Luxury carmaker Rolls-Royce Holdings PLC yesterday said it recorded a 25 percent jump in sales last year, underpinned by solid demand for its first-ever SUV, Cullinan, just a year after the launch.
The 116-year-old British company said it sold a record 5,152 cars, compared with 4,107 units in the prior year.
“Worldwide demand last year for our Cullinan SUV has driven this success and is expected to stabilize in 2020,” chief executive officer Torsten Mueller-Oetvoes said in a statement.
The Cullinan was unveiled in 2018.
The BMW-owned brand’s strong numbers serve as a breather at a time when the global automobile industry is still grappling with various challenges amid a broader economic slowdown that dented sales of automakers such as Volkswagen AG and Ford Motor Co.
North America continued to be the biggest contributor with about a third of Rolls-Royce’s total sales, followed by China and Europe.
BENTLEY
British luxury carmaker Bentley returned to profitability, helped by a 5 percent sales increase after a strong performance in Europe and the Americas, the Volkswagen-owned brand said yesterday.
Sales reached 11,006 vehicles, boosted by the new Continental GT Convertible model and a series of derivatives and limited edition models.
“This result secures Bentley’s return to profitability, demonstrates the successful implementation of our turnaround, and sends a clear signal for the potential of Bentley for 2020,” chief executive officer Adrian Hallmark said.
The firm did not disclose its profit figure for the year, but in the first nine months last year, operating profit stood at 65 million euros (US$73 million), according to previously released figures from Volkswagen.
Sales in China fell by just over 12 percent to 1,940 models, which Bentley said was due to the lack of availability of cars as the Continental GT only arrived last month.
ASTON MARTIN
Meanwhile, Aston Martin Lagonda Ltd said that its annual core profit would plummet more than 45 percent from 2018, as weak demand in Europe led to a drop in wholesale volumes.
The 106-year-old firm, famed for being fictional agent James Bond’s brand of choice, in November had highlighted tough trading conditions, particularly in the UK and Europe, and weak demand for its Vantage model.

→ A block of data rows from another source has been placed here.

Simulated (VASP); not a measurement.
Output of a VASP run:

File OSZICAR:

The company said these conditions had continued through its peak delivery period last month and led to a 7 percent drop in wholesale volumes for the year.
It expects adjusted earnings before interest, tax, depreciation and amortization (EBITDA) of between £30 million and £140 million (US$39.6 million and US$184.66 million), compared with £247.3 million a year earlier.
“From a trading perspective, 2019 has been a very disappointing year,” chief executive officer Andy Palmer said, as the company now expects adjusted EBITDA margin of 12.5 percent to 13.5 percent, down from 22.6 percent in 2018.